Safari and KHTML again

carewolf's picture
Development

I just wish to weigh in on debacle to clear up some mistakes. First of all I would like to say I agree with Zack. The annoying part is not that Apple don't cooperate as much as they could. They are actually helpfull in answering questions and _tries_ at least to separate OS X specific features in the code (allthough they fail miserably at it). No, our problem are users who think Apple does more and underestimate the effort it takes for us to implement patches from WebCore. We are doing this for free and for fun, all we really want is appreciation for our effort.

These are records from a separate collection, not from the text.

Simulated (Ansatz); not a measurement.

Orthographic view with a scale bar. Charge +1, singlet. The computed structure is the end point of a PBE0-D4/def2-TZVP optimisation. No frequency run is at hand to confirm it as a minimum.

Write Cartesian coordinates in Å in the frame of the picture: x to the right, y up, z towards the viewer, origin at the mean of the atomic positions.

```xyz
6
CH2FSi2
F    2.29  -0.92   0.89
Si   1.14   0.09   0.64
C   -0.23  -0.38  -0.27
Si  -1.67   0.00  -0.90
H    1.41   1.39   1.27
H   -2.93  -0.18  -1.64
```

In December 2004 I "ported" the CSS text-shadow property from WebCore. I put ported in quotes because the only thing ported was the code to parse the property. In the rendering Apple had created an extension to KWQ (their Qt) that used an OS X call to draw the shadow. This meant that to "port" it I had to write the shadow drawing myself. Not that I mind, it was pretty fun work. I was just saddened to see afterwards that many people assumed I had just merged a WebCore patch. The advantage of the reimplementation though is that we can apply any number of shadows like the standard requires, while Safari can only apply the one OS X supports.

The situation was even more extreme with the white-space patch. The goal was to make "white-space: pre" work like it did in WebCore. But the actual patch I merged from WebCore was exactly _one_ line of code. On top of that I had to merge the right 3 or 4 other changes that it broke, write several hundred lines of code myself and spend several weeks hunting corner case regressions. So the port of white-space: pre was one line of code from WebCore and several hundred written by myself and many weeks work. Yet it is treated as something I "ported" from WebCore. No wonder Zack is bitter if he has experienced the same. Of course the advantage again is that by redeveloping I could do it better than Apple, and thus KHTML supports both white-space: pre-wrap and pre-line from CSS 2.1 that Safari does not.

For those interested in the Acid2 patches I can say that I have merged three of them now and just need to fix a few new regressions. For small simple patches like these it takes 1 or 2 hours to merge them. It is still somewhat easier than to redevelop which would take at least a few hours more. Don't expect all of the patches. First of all the Acid2 test is complete crap. It doesn't really test any important features and the only thing it caught we couldn't do was min/max on positioned elements, the rest of the test are just obscure corner cases of error fall-back. Second of all some the patches by Dave are written in ObjC and is a joke to publish as KHTML patches. And lastly I believe correctly parsing SGML comments should be considered a bug.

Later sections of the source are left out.